I previously knew him as a Downtown Miami jeweler, a client who smuggled extremely expensive designer bags into the United States through a confederate operating out of the Bahamas. A cut below the quality the European manufacturer imported into America, they were essentially banned here, but my client found a way to source them, and bring the into South Florida, right under the noses of US Customs, who was then focused on stopping the tsunami of cocaine trying to gain entry. Covert shipments were coordinated over shortwave radio, much in the way that drug traffickers communicated much more unlawful transport.
His lucrative efforts were illegal, and he was eventually sued to disgorge his illicit profits; the attorney for the manufacturer, a former AUSA, is now a Justice on the United States Supreme Court, and he did have to hand over all the payments he had earned, but that's not why he is included here. Years later, he contacted me after dropping out of sight when he was working with Russian organized crime, the kind of business that, once involved, you are not ever able to extricate yourself from, if you get my point.

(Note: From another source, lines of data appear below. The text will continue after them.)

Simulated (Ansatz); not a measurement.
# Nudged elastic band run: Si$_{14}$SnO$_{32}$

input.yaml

My client, wearing an old army field jacket, instead of his usual finery, met me on a North Miami street corner, and ushered me into a small apartment where I met his new young girlfriend; he had left his wife and family, and was involved in a nasty divorce; Talk about a lifestyle change, he had gone totally underground.
He handed me the New Jersey Federal indictment in United States vs. Steven Lasala, and proceeded to educate me about International Product Diversion, an esoteric money laundering technique that I have previously explained in detail on my blog in the past, but which is apparently not widely understood.
The point is, the technique relies upon the method through which American manufacturers seek to sell off remaining stocks of consumer goods which are about to expire and become illegal to vend. They export their large inventories abroad, at greatly reduced prices, basically at their net net cost, free of advertising and marketing costs, and profit. The trick is that, in their zeal to unload goods that are imminently worthless for sale, they present an opportunity for laundrymen posing aa foreign purchasers or charitable or nonprofit organizations, who will take these still valuable goods for a small fraction of their advertised prices, return them to the Continental United States, or otherwise divert them from actual export, relabel them and resell them wholesale to retailers, cleaning up the proceeds of crime in the process.
Relabeling expired or soon-to-expire consumer goods is nothing new here in Miami; we had a major case years ago where relabeled expired baby formula make infants sick, and the vendor charged, although he never drew any prison time with his conviction.
Readers who wish to learn more about the subject are urged to access our previous articles, entitled Tradecraft 101 Part One: Money Laundering Through International Product Diversion and A Primer on International Product Diversion.
BTW, in case you are interested, my former client did survive the experience, and reinvented himself, but that's a story for another time. I certainly won't tell you who or where he is, as he deserves his anonymity, and fresh starts are what America is all about.